Calvin Rand (1929-2016) was a co-founder of the Shaw Festival, and a supporter of cultural organizations through-out Western New York and beyond. As members of our community pass we look back on their accomplishments and the role that they played in the community. With Calvin his involvement was so extensive that I feel it is better to remember him by a conversation. In 2010, Calvin, Carolyn Morris-Hunt, and I had lunch in his home. His health was not great at the time and Carolynn and I wanted to bring him something to eat.
He was concerned about Buffalo because it was not the place that he remembered fondly from his youth. Sure there were things that were better, but what troubled him most – on this day – was about race relations in the city. I had a shared concern, but not being from Buffalo or having nearly the historic understanding. Calvin asked what had happened and I wasn’t quite clear on what he was thinking.

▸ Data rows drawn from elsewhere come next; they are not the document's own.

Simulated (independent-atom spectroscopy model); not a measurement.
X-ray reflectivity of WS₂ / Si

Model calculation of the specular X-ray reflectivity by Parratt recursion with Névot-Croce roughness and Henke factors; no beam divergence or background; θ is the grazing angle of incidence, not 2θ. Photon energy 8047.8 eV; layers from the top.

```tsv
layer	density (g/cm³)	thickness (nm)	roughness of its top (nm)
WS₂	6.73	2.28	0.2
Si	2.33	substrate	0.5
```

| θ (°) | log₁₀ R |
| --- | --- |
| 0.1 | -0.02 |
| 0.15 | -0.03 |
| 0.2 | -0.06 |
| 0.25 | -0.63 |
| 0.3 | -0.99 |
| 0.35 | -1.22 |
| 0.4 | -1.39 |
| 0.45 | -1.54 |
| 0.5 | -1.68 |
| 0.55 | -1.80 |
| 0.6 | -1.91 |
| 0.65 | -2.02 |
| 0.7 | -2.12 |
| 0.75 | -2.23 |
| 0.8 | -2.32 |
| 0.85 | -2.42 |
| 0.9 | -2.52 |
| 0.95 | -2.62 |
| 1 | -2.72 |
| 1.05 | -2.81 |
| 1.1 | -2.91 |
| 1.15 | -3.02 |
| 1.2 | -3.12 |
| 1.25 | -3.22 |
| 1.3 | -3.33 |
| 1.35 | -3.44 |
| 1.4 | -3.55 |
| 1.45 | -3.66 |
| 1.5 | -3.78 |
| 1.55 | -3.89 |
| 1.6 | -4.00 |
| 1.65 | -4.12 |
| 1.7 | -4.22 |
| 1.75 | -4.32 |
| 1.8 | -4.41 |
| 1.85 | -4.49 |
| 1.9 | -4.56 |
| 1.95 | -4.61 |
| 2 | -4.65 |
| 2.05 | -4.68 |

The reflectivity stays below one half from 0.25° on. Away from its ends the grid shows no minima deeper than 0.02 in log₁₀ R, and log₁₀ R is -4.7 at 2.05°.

He then told me of the great club scene in Buffalo, he did not mean the Buffalo Club and Saturn Club or Marcella’s and Sportsman’s. He was specifically referring to Little Harlem, Montgomery’s and the other jazz clubs that the city previously celebrated. All of which he noted were eastside clubs. It wasn’t the music that he was missing it was the fact that even in a racially divided city – no matter what their background – people came together somewhere.
This was not the statement of someone thinking that the city was a perfect place in an earlier day and age, but rather someone who did not see the connections that he experienced. He was not looking to move back in time he was looking for what was lost, over a time which some people felt so much had been gained. It wasn’t a rose-colored glass memory. He knew that in the past many people were free to move about the community in ways that others could not, but was looking for those places that the community still came together.
Buffalo, like most cities, has struggles that are frequently glossed over by large strokes of economic failure and success. What was interesting, was that Calvin was a person who also looked at other ways to understand the success and failure of community. So many remembrances occur when someone passes away. All of us in the cultural community will certainly think about that time, at that event, when Calvin said something funny and the times that he challenged others to step up and support all of us. I will try to think of the essential interest he had and for me that was bringing people together, people from all areas of the community.